By JUSTIN MCDEVITT
There are two mistakes you can make when watching 1986’s CHOPPING MALL. An excusable mistake: thinking this movie is a traditional slasher with a flesh-and-bone evil dude doing his murders. An inexcusable mistake: thinking this movie takes place in a grocery store.
(I did both.)
A month into lockdown, my friend Charles and I started watching movies together every night. This involves a now streamlined system of hitting play at the same time from our separate homes and texting for pauses whenever someone needs a bathroom break or a whisky refresher (me). We almost exclusively watch horror movies with him choosing the latest releases from Shudder and me wanting to watch Hellbound: Hellraiser II every time. For a week in August, I was banned from picking any ’80s films. Luckily, we alternate picks. I suggested we watch Chopping Mall, a movie I told him I saw before, claiming all I could remember was that it was a slasher in a grocery store.
I don’t know why I thought it was a grocery store horror movie. I’m still convinced a supermarket slasher exists although I couldn’t find it (if you know of this film, please write to me, I’d like to see it again and confirm I did not hallucinate the entire experience). But we’re not talking about grocery store murders, we’re talking about CHOPPING MALL. Originally called Killbots, the film stars Kelli Maroney, Russel Todd (Friday the 13th Part 2), and Barbara Crampton (You’re Next). Running time: 76 minutes (honestly, the perfect length).
The Park Plaza Mall introduces three shiny, new, protective robots designed to prevent all-important mall crimes. They are, we are told, harmless. We are also told that “absolutely nothing can go wrong.” If you’re ever wondering what Return to Oz’s TikTok would look like if given a Grease baddie-style transformation look no further than these robots. BUT WAIT. Lightning strikes the mall (I hate when that happens), and the robots turn into murderers! Although the mall is closed, eight of the young employees decide to stay and throw a party in the furniture store. Furniture store = lots of beds for canoodles.
As much as I want to laugh at The Big Party happening in a furniture store, I fully would go if invited. Does CHOPPING MALL exist in the same universe as Stephen Sondheim’s musical-in-a-mall Evening Primrose? I wish.

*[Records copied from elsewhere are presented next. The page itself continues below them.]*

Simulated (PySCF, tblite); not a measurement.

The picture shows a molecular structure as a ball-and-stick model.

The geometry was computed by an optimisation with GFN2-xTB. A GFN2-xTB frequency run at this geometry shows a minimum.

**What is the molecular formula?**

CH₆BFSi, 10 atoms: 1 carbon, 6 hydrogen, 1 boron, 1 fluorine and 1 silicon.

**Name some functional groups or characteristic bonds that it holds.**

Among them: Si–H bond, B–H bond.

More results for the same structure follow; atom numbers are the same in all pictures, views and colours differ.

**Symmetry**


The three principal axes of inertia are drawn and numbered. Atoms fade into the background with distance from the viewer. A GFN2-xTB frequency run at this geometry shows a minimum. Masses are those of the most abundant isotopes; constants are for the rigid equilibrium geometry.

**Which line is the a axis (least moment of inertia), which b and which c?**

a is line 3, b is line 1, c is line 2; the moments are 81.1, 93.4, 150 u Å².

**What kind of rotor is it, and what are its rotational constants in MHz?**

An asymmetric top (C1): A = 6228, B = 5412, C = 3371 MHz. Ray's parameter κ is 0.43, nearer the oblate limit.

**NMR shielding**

This movie is probably why parents and the Pentagon were so afraid of Furby. But just like the four Furbies I owned growing up (one for each of the friends I did not have), I found the Killbots entirely adorable. And, might I add, their manners are perfection. After a murder, a Killbot will declare, “Thank you and have a nice day!” I will have a nice day. Thank you!
Our resident Hot Girl (Suzee Slater) shags the Jock (John Terlesky) in one of the many beds in this mall. She demands the Jock buy her cigarettes, a brand called Virgin Lights, before they can continue their adult cuddles in a scene reminiscent of Lynda’s “Get me a beer” moment from Halloween. Hot Girl says, “When I’m happy, everyone’s happy.” I like her energy. I almost reached for one of the two emergency cigarettes I keep in a drawer behind several bottles of essential oils. Jock goes to fetch her cigarettes from a glorious invention called a “cigarette machine” that I vaguely recall from my youth.
His death is an exciting moment of equal-opportunity exploitation because he is killed in the semi-nude which makes the film feel less overtly problematic through a 2021 telescope. I was recently talking to a friend who said he didn’t like horror movies because he couldn’t stand seeing women being chased. This problem did not occur to me as I’ve spent my entire life pretending I’m Jamie Lee Curtis or Neve Campbell in the final chase scene (a bold assertion when we all know I’d be the first kill).
Hot Girl goes to find her Jock and her cigarettes. She happens upon the CLEARLY DEAD Jock, and yet she tries to shake him awake, telling him how she doesn’t, “need his shit.” I really admire her self-respect. If the man I had just banged in a mall was lying dead on the ground I would gently stroke his shoulder and whisper, “I’m so sorry to disturb you, but was it something I did?”
These teens go to the MOST BORING STORES. Furniture store, department store, paint store. Scoff! Where are the video and comic book stores? The Lost Boys may not be the greatest movie ever, but its seaside amusements and boardwalk are outfitted with an amazing comic book and video store I could absolutely spend the rest of my life inside. When presented with danger, Our Dumb Kids band together. Their survival is not politicized. In horror movies there is often clique-branching: jocks and nerds, stoners and cheerleaders, blondes and brunettes (absolutely no redheads allowed). Maybe this is my quarantine year (and then some) talking, but the camaraderie was refreshing.
Final thoughts: I was so happy this movie stayed horror. I was nervous robots would lead us down a murky hallway towards science fiction. The nudity is minor. In fact our Final Girl spends most of the film in a pink sweater vest I might have searched unsuccessfully for on eBay.
I do wish they found weapons more tailored to the mall experience. These kids procure guns, flares, and medium-sized cans of gasoline. If I was trapped in my childhood mall I would be too busy stealing all the clothes from Abercrombie and Fitch to search for weapons (I’m not proud of this confession). When the Killbots inevitably arrived to do murders I would have no other weapons available to me besides the Abercrombie cologne which still haunts my dreams and nasal passages. I would douse myself in cologne then seduce the Killbots into letting me join them as a “fashionable” Renfield.
Alas, that is not how the film ends. Instead, Allison (Kelly Maroney) lures the final Killbot into a paint store and throws a flare, blowing him to robot bits. Moment of silence for Killbots.